In both cases, the customer gets coffee alone, but this One-coffee is each time accompanied by a different negation, first coffee-with-no-cream, then coffee-with-no-milk. (In a similar way, Eastern Europeans in 1990 did not only want democracy-without-communism, but also democracy-without-capitalism.)

What we encounter here is the logic of differentiality, where the lack itself functions as a positive feature—the paradox rendered nicely by an old Yugoslav joke about a Montenegrin (people from Montenegro were stigmatized as lazy in the former Yugoslavia): why does a Montenegro guy, when going to sleep, put at the side of his bed two glasses, one full and one empty? Because he is too lazy to think in advance if he will be thirsty during the night. The point of this joke is that the absence itself has to be positively registered: it is not enough to have one full glass of water, since, if the Montenegrin will not be thirsty, he will simply ignore it—this negative fact itself has to be taken note of by the empty glass, that is, no-need-for water has to be materialized in the void of the empty glass.

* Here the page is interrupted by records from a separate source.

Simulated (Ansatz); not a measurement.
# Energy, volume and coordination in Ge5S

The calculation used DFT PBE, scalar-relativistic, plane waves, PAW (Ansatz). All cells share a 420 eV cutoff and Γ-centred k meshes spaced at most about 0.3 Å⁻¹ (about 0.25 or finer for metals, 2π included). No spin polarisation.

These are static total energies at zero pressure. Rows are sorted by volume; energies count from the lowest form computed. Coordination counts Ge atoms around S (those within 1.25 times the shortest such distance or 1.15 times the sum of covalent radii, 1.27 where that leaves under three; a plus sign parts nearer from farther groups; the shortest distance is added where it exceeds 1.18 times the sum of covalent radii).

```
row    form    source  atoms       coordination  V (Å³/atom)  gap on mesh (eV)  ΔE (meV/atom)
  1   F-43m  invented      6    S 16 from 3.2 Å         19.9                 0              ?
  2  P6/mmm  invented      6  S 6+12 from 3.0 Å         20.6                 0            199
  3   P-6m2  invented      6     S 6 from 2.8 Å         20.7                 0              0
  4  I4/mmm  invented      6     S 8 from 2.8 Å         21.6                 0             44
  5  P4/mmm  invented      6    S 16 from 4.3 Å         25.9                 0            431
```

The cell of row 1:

There is a political equivalent of these lines: in a joke from Socialist Poland, a customer enters a store and asks: “You probably don’t have butter, or do you?” The answer: “Sorry, but we are the store that doesn’t have toilet paper; the one across the street is the one that doesn’t have butter!”*

—Slavoj Zizek, Zizek’s Jokes

“You consider that to be important?” he asked. “Exceedingly so.” “Is there any point to which you would wish to draw my attention?” “To the curious incident of the dog in the night-time.” “The dog did nothing in the night-time.” “That was the curious incident,” remarked Sherlock Holmes.

—Sir Arthur Conan Doyle, Silver Blaze in The Memoirs of Sherlock Holmes

There is more than one way not to read, the most radical of which is not to open a book at all. For any given reader, however dedicated he might be, such total abstention necessarily holds true for virtually everything that has been published, and thus in fact this constitutes our primary way of relating to books. We must not forget that even a prodigious reader never has access to more than an infinitesimal fraction of the books that exist. As a result, unless he abstains definitively from all conversation and all writing, he will find himself forever obliged to express his thoughts on books he hasn’t read.

Reading is first and foremost non-reading. Even in the case of the most passionate lifelong readers, the act of picking up and opening a book masks the countergesture that occurs at the same time: the involuntary act of not picking up and not opening all the other books in the universe.

—Pierre Bayard, How to Talk About Books You Haven’t Read


In lieu of me finishing my annual review post, I hope you’ll enjoy this homage to Kieran Healy’s list of books he did not read in 2003. Here are my ten favourite books I didn’t read this year, arranged in the precise order in which I didn’t read them.

1. Charles Dickens (All of Him)

There was a time when I merely happened to not read Dickens, in the same way one happens to not visit Paraguay. But in 2024 I elevated my not-reading-of-Dickens to the first degree. Though he haunts my bookshelf, seeping through the canon of the English novel, I steadfastly refuse to attend to him. Truth be told, the thing that most compels me to read Dickens is the Herald Quiz.

2. Metamorphoses, Ovid

The book I have quoted the most this year having read the least. I bought a beautiful volume that has transformed by Zoom background magnificently. In fact, its contribution to my digital persona has been so significant that actually reading it would feel like a betrayal of its true purpose.

3. Things Hidden Since the Foundation of the World, Girard

The title alone suggests it was meant to remain unread. From the moment I found a copy in the annals of Pegasus I decided I would not read it until I had first read The Bible. What I didn’t know then was how long I’d spend not reading The Bible.